Mike’s Bible Reading Journal
May 19, 2026 — Day 135 of 365

2 Chronicles 18–20 — Jehoshaphat names God’s throne in verse 6 before he names the horde in verse 12. The famous prayer of verse 12 stands on what the king said first.

The Texts

“O LORD, God of our fathers, are you not God in heaven? You rule over all the kingdoms of the nations. In your hand are power and might, so that none is able to withstand you.”
— 2 Chronicles 20:6

“Will you not execute judgment on them? For we are powerless against this great horde that is coming against us. We do not know what to do, but our eyes are on you.”
— 2 Chronicles 20:12

“The battle is not yours but God’s… You will not need to fight in this battle. Stand firm, hold your position, and see the salvation of the LORD.”
— 2 Chronicles 20:15, 17

“You abandoned me, so I have abandoned you to the hand of Shishak.”
— 2 Chronicles 12:5

“In returning and rest you shall be saved; in quietness and in trust shall be your strength. But you were unwilling.”
— Isaiah 30:15

“He disarmed the rulers and authorities and put them to open shame, by triumphing over them in him.”
— Colossians 2:15

“While we were still weak, at the right time Christ died for the ungodly.”
— Romans 5:6

“Yet once more I will shake not only the earth but also the heavens… in order that the things that cannot be shaken may remain. Therefore let us be grateful for receiving a kingdom that cannot be shaken.”
— Hebrews 12:26–28

The Observation

“Will you not execute judgment on them? For we are powerless against this great horde that is coming against us. We do not know what to do, but our eyes are on you.” — 2 Chronicles 20:12

The verse has three parts. The king asks God to execute judgment on the invading enemy. He confesses that Judah is powerless against them. He admits that he does not know what to do. The line that holds these three together is “but our eyes are on you.”
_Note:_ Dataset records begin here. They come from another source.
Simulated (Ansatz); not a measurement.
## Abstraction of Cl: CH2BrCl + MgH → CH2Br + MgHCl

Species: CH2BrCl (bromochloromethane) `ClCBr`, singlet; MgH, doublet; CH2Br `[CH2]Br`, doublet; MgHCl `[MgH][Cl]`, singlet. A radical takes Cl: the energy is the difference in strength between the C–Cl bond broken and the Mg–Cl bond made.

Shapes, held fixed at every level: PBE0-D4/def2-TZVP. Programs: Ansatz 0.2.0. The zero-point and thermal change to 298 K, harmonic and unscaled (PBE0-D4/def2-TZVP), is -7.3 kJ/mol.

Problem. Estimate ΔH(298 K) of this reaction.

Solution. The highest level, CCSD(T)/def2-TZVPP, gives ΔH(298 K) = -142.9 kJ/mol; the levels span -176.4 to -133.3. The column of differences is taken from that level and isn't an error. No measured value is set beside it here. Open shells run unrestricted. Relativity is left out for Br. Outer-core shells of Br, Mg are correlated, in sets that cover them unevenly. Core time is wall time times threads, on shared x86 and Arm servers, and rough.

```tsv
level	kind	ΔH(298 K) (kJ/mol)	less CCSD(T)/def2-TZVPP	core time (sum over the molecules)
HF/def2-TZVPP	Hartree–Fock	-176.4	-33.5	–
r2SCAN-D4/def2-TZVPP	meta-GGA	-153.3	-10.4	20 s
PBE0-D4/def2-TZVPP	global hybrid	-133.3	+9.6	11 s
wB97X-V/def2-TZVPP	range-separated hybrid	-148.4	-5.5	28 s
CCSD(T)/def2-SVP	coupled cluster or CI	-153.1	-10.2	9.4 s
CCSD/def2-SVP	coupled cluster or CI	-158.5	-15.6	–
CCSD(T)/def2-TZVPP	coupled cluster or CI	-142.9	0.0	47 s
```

Christians often remember just the last clause. The whole verse rests on something the king said earlier in the same prayer:

“O LORD, God of our fathers, are you not God in heaven? You rule over all the kingdoms of the nations. In your hand are power and might, so that none is able to withstand you.” — 2 Chronicles 20:6

The throne is named first. Only then does the king name the horde. By the time he says “we do not know what to do,” he has already said where his eyes are. Verse 12 is honest faith because verse 6 is true.

What Came Out of Studying It

The shape of the prayer. Jehoshaphat begins with God. The covenant Lord rules every kingdom, holds power and might in his hand, faces no army that can stand against him. The horde of Moab, Ammon, and Mount Seir is real, but the king names it only after he has named who God is. His ignorance and his fixed gaze are both honest because the God he is looking to is real. After he prays, Jahaziel answers him in God’s name: the battle is not yours but God’s; stand firm and see the salvation of the LORD. Singers go out before the army. God himself wins the battle. Judah watches.

How Jehoshaphat came to pray this way. Two chapters earlier, Jehoshaphat sat in Samaria with Ahab and watched four hundred court prophets tell their king what he wanted to hear. Micaiah alone told the truth and was slapped for it. Jehoshaphat saw what a king becomes when he surrounds himself with yes-men. The next chapter, Jehu the seer rebuked Jehoshaphat himself for his alliance with Ahab and named the cost. Jehoshaphat repented and reformed his courts so the truth would have a place to be heard. By chapter 20, his court was clear and his heart had returned to God. When the horde came, he had ears to hear and eyes to look up.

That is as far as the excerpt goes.